Can TVM now support batched inference? Autotvm runs twice as long as tensorflow

I have a tensorflow model. The cpu inference performance is poor when the batch is 500 online. After using autoTVM optimization, the performance of 500 times is much worse than tensorflow 500 batch. Can TVM support batch inference?

With 50 times 1000 batch, tensorflow cost 8.62s on my mac, while autotvm cost 15.85s.

You can try to use batch 1 for tuning and 500 for inference. The time should be just around (batch size) * (single batch inference time). Current TVM HCHW/NHWC conv2d does not tune the batch size, but some work is ongoing.

1 Like

My model does not contain conv2d, the most time-consuming op is nn.dense. Do you mean using optimized history to build the relay using batch 500 and then do inference?
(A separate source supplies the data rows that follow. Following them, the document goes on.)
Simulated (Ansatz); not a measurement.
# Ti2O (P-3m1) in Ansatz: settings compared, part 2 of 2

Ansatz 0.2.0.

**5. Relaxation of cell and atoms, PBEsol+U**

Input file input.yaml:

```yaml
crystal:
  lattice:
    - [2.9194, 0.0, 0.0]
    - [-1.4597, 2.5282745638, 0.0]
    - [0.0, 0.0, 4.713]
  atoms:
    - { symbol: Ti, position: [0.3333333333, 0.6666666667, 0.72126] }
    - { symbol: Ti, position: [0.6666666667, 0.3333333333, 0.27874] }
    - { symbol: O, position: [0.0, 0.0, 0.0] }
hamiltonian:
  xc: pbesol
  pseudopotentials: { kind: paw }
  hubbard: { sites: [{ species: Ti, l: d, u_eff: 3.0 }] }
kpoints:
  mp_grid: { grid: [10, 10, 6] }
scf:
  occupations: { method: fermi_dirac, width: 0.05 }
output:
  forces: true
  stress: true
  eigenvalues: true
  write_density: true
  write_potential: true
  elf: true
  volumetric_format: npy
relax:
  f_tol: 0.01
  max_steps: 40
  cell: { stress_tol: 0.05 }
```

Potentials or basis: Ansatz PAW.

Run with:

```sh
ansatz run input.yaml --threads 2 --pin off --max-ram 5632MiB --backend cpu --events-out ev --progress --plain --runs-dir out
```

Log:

Dense is another issue tho. In this case you have to tune the model with batch size 500. Did you try graph tuner after tuning each op? Another option is enabling cBLAS for dense ops by setting target=llvm -lib=cblas

Thank you very much. Tonight I will try what you said. The graph tuner throwed an exception, so i only tuned each op…

Thanks @comaniac, with batch size 500 and llvm -mcpu=haswell -libs=cblas, compared with tensorflow, tvm gets 2~3X performance improvement. But the graph tuner will still throw an exception.

I am not sure if graph tuner is still applicable when cBLAS is used. Maybe @kevinthesun could provide more details about it.

You don’t need graph tuning while using cblas.

Thanks, @kevinthesun, @comaniac